Drnaso unveils his world visually as a form of cartoonish realism, simple, clear lines capturing the world around the balloonish people that seem inspired by the rounded figures you find in some folk art. That’s coupled with a faded coloring motif that gives the impression of the people and their world as barely even being there. It’s an otherworldly presentation, but not one that borrows from anything previous. It’s its own otherworld.

Individually, each story stands alone, though might not promote the level of emptiness that Drnaso’s pieces add up to. Banded together, they are a tapestry of people not really being capable of helping other people. Drnaso’s stories take the connections between people — co-workers, family members, neighbors, classmates, childhood friends — and examines their effectiveness in binding a society in a helpful way.
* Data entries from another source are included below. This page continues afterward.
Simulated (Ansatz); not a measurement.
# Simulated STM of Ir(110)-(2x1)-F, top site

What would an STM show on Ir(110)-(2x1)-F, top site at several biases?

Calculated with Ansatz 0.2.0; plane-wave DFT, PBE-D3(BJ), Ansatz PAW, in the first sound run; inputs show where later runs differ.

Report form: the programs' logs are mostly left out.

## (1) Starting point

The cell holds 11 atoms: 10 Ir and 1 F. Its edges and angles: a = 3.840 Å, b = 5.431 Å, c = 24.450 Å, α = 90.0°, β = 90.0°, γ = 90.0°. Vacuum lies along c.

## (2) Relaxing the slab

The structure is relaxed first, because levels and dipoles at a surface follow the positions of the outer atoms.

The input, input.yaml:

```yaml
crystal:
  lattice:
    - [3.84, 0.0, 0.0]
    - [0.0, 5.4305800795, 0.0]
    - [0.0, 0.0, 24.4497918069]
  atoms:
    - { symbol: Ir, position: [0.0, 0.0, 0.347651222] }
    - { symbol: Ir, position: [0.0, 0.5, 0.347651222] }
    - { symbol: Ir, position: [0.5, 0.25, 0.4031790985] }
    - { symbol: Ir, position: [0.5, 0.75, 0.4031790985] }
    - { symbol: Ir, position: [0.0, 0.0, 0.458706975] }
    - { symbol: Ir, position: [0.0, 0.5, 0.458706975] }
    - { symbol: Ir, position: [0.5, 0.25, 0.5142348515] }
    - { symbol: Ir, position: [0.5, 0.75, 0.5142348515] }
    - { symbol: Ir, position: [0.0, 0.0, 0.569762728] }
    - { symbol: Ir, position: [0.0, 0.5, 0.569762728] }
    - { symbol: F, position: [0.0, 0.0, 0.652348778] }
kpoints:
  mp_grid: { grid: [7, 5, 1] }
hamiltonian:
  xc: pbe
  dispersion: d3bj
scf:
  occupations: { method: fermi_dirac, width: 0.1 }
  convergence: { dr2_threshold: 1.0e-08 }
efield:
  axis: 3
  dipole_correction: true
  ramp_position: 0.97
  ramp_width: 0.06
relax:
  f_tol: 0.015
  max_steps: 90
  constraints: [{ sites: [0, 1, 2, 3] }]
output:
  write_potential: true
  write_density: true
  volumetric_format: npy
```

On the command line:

Beverly is a book squarely in the Ware/Clowes mold but it’s very very well done, and deserves more attention.

charlie chan

And before that, The Beat’s Kyle Pinion announced The Art of Charlie Chan Hock Chye is 2016’s first superlative graphic novel

While the subject matter of The Art of Charlie Chan Hock Chye centers on the life and times of the creator it’s titled after, the potentially richer portion of the text is focused more on Singapore’s history and how Chan views it through the lens of the artist. Chan himself is a fiction utilized to convey the ever shifting political landscape of Singapore, from British colony to Japanese occupation to the rise of its own self-governance, with a failed merger with Malaysia in between. This theme is nailed with a hammer from the proverb that sits inside the cover: “One Mountain Cannot Abide Two Tigers”. Those two tigers that Liew references are the recently passed long-time political leader Lee Kuan Yew and the slandered and wrongly imprisoned Lim Chin Siong, two men that once worked together for Singapore’s future but found that political power could only be centered in one individual.

I would totally agree here; Sonny Liew’s work here is definitely one of the most amazing and powerful comics produced in the last…five years!

BUT WAS IT THE FIRST OF 2016??????
ROSALIE LIGHTNING cover Technically, and for my money, the VERY FIRST COMICS MASTERPIECE of 2016 came out on January 6th and it was Tom Hart’s Rosalie Lightning. The PW review came out in December!

Rosalie Lightning is a masterpiece—and a luminous tribute to a brief, beautiful life

 

Are there any other potential early masterpieces we’ve missed? 

While I’m kidding around with this, is is interesting that no book has really seized the general imagination of the “graphic novels are not just for kids” crowd the way, oh, Can’t We Talk About Something More Pleasant did, or The Sculptor did, or going back a few years, Beautiful Darkness.

Maybe the audience is just jaded by the succession of masterpieces.

Or maybe there’s a little lull going on here. The other day I was messaging with some comics folk and noted “The energy seems to have gone out of comics all of a sudden.” I mean there’s lots going on and lots of enthusiasm and lots of great comics. Not sure what is happening really; just another cultural shift.

Anyway, vote! What is the first great comic of 2016!

2 COMMENTS

  1. Haven’t read any of these yet, but Chippendale gets my vote based on past masterpieces.
    Not fair, I know.

  2. We’ve definitely had a bumper crop in the first few months (and you didn’t even mention Patience). Too many to afford, dammit.

    And then the year end best lists will come out telling us how great Ms. Marvel and Batgirl are. They really can’t be compared, but they always are.